Stop and Think

I’ve known my friend Barb and her husband Alan for over twenty years. Recently Barb has been dealing with a condition that is limiting and painful. As a result, she started take a pain management class. One of the great things she took away from the class is Stop and Think. “If you take nothing else from this class,” the instructor said, “that will get you through so much. And if you don’t take that in, nothing else I tell you will help.” Oh what a simple lesson, yet so often forgotten.

Stop and think reminds me of a safety lesson from grade school oh so many years ago. If you ever find your clothing on fire don’t run, rather, Stop, Drop and Roll. I’m pretty sure that we can apply this here because so often whenever we run into difficulties, we run around like the proverbial headless chicken. Stop, drop and think! I have the urge to do something to make things right and better. I want to help and do. However, I don’t always think my solutions through and often react by doing the same thing I did the last time I had this problem, which, obviously didn’t solve the problem because here I am trying to solve it again. Stop and think. I’ve come to the conclusion lately that ‘common sense’ isn’t all that common at all. There are a lot of folks out there in the world going off half-cocked doing and saying things that, if they had stopped, sat down and thought about it, wouldn’t have done or said.

In my recovery program, it is extremely important that I stop and think. At first it is difficult. It seems so easy to go to my angry place because of what my partner did. It is easier to slip into self-pity than to stop and think about the situation. The pill bottle or the liquor bottle will help out. I try the ‘easier, softer’ solution rather than stopping and thinking about what I am doing. We are breaking a habit that has been practiced for years. So the idea of stopping and thinking is new. And I must stop and think I can ask myself what’s the next ‘right’ thing that I need to do?

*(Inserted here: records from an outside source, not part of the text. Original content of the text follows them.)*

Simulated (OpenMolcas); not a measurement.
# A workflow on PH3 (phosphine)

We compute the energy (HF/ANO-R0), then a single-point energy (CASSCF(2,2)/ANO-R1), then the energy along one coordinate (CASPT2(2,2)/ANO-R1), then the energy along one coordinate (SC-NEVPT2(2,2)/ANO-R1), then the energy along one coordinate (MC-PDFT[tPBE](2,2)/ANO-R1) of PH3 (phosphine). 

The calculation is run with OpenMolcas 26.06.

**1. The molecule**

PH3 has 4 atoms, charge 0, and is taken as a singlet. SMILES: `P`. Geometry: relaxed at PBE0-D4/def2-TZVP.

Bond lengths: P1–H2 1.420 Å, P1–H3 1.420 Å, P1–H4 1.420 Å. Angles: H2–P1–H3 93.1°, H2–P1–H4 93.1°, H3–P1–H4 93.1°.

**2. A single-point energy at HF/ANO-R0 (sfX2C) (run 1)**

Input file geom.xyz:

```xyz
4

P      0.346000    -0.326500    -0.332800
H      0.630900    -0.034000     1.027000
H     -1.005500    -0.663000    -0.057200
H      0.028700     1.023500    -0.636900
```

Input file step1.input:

It’s not easy at first. I have neither the tools nor the experience to have any idea of what the ‘right’ thing to do is in this situation. Stop and Think Tim. I can talk to my sponsor or other addict about it. I can (and so often still do) say the Serenity Prayer to help calm and focus my thoughts. I can learn to play the tape through to the end, envisioning the results. In the process of my thinking about it, the answers came.

Sometimes the best thing about stopping and thinking is the realization that I don’t have to ‘do’ anything about this. So much of what was happening around me wasn’t my problem. I didn’t have to fix anything because it was never up to me to fix it. And other times when I trying to solve a problem it dawns on me that it isn’t a problem to be solved, rather, it’s a fact that must be accepted.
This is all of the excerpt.